Every time people have to create a new password is like engaging in a lengthy challenge. That’s because they are forced to consider several password rules before the website even lets them submit their choices. These tedious guidelines include a large number of characters, special characters, at least one uppercase, and a good memory to remember the result. Bill Burr created these indications around 15 years ago. However, after so many years of struggles, the author changed his mind.
Author of Password Rules Apologized to Online Users
In 2003, a manager at the National Institute of Standards and Technology wrote eight pages of guidelines. He was Bill Burr. The document is known as the “NIST Special Publication 800-63. Appendix A.” Soon afterward, the paper became the bible of online users that preaches the right way to create secure passwords.
Since that point on, websites adopted these requirements to guide users on their mission to sign up with a new password and username. Therefore, people couldn’t create their bank accounts, emails or other online accounts unless they came up with a series of normal, uppercase, and special characters.
However, Bill Burr wasn’t a security expert no matter how high in the professional hierarchy he used to be. The retired 72-year-old professional recently spoke about his 2003 manual. He took this opportunity to apologise to online users. He confessed that his source of inspiration was a white paper written before the web came to be.

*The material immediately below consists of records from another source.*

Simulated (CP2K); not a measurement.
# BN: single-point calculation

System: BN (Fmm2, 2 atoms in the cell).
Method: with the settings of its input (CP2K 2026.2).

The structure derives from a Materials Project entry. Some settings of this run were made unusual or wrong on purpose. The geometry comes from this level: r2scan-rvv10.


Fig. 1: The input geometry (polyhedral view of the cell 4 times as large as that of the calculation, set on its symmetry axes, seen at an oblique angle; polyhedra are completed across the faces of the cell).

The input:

“In the end, [the list of guidelines] was probably too complicated for a lot of folks to understand very well.”
NIST Changed Guidelines to Recommend People to Choose a Combination of Words as Passwords
New research shows that a string of several words that are easy to remember makes a more secure password than a short, random line of characters. For instance, a computer would need 550 years to guess a combination of four words.
However, it would only need three years to crack a line created in alignment with the old password rules. As a consequence, the new NIST guidelines encourage people to pick a long phrase as a password.